Obviously I think highly of FDR.
But he was just a man and just a politician, the most brilliant politician to ever hold the office, which means he was the most gifted when it came to the art of the deal.
Roosevelt wheeled and dealed.
That's a way of saying he compromised.
A word that is synonymous in a lot of people's minds with "sold out."
Unfortunately, it real life it often does mean selling out some people.
FDR saved the United States. He made it a better place too. We love him for it now.
But how would we have felt if we---and apologies to my readers over 70, but by we here I mean those of us in the liberal blogosphere who were not alive or old enough to understand what was going on back then---were around to see him make deals with Big Business to get their support and trade away rights and opportunities for black Americans for the votes of Southern populist but racist politicians who were glad to embrace the New Deal but only for their white constituents? How would we have felt when he turned away Jewish refugees fleeing Hitler's Europe and ordered the internment of thousands of Japanese-Americans and then asked their sons to go fight and die for the country that did not trust their loyalty? What would we thought when the firestorms engulfed Tokyo and Dresden? And how would we have reacted when we learned what he'd given away to Stalin at Yalta and that the bombs that obliterated Hiroshima and Nagasaki were his legacies?
One of the only three great Presidents we've had and he failed us and himself and his God---FDR was a believer, by the way---so many times.
Look at what FDR did and look at what he did wrong and look at all he wasn't able to do.
Now tell me.
What did you think President Hillary Clinton was going to be able to do?
What do you think President Barack Obama will manage to accomplish?

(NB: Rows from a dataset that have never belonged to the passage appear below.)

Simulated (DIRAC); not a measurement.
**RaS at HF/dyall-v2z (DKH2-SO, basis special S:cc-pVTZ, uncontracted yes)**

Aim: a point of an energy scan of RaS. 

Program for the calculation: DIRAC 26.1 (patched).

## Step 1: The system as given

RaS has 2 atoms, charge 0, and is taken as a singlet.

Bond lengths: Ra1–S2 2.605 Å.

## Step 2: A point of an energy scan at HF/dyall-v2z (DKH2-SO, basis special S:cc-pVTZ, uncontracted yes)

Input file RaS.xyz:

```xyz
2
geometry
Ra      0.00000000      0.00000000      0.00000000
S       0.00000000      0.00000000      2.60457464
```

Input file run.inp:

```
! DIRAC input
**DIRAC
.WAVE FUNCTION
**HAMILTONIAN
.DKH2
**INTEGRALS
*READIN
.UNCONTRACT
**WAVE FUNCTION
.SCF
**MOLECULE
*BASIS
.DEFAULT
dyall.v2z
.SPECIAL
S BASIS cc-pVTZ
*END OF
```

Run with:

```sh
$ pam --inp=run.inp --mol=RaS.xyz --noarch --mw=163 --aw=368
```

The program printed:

I'll tell you what. I won't be satisfied but I will be glad (and amazed) if at the end of eight years these things are done:
The war in Iraq is over.
We have a federal regulatory system that doesn't let tainted meat into the supermarkets and allow poisoned toys to wind up in the hands of our children.
Our Justice Department is a department of justice and no longer the legal legbreakers for the Republican Party.
We have at least one more even moderately liberal judge on the Supreme Court.
We have something close to affordable, universal health insurance.
We have made some strides towards reducing our dependence on fossil fuels and slowing global climate change.
That's far from all I'd like the next President to have accomplished but it's still a tall order, even for another FDR, which we aren't going to get.
But none of that needs another FDR to get done. It just needs a well-intentioned and competent Democratic President and a real Democratic majority in both houses of Congress.
This is why I've kept saying and will keep saying that more than it matters which one is in the White House, Clinton or Obama, it matters who is in running the show in Congress. Right now it's the Bush Dogs and the Republicans.
The next President doesn't have to be another FDR for another reason.
We already had FDR for President.
His government and country are still there. What the next President needs to do is steer us back towards it. We're off course. But his ghost is there, up there on the highland, waving to us, showing us the way home.
We'll get there.
We don't need a great sailor at the helm.
Just a captain who can follow his own nose and a crew willing to put their backs into it.
We're the crew.
Bush and Cheney haven't been content with going after FDR -- they've been giving it their best shot to exorcise Washington and Lincoln as well with their theory of elective dictatorship ("unitary executive theory").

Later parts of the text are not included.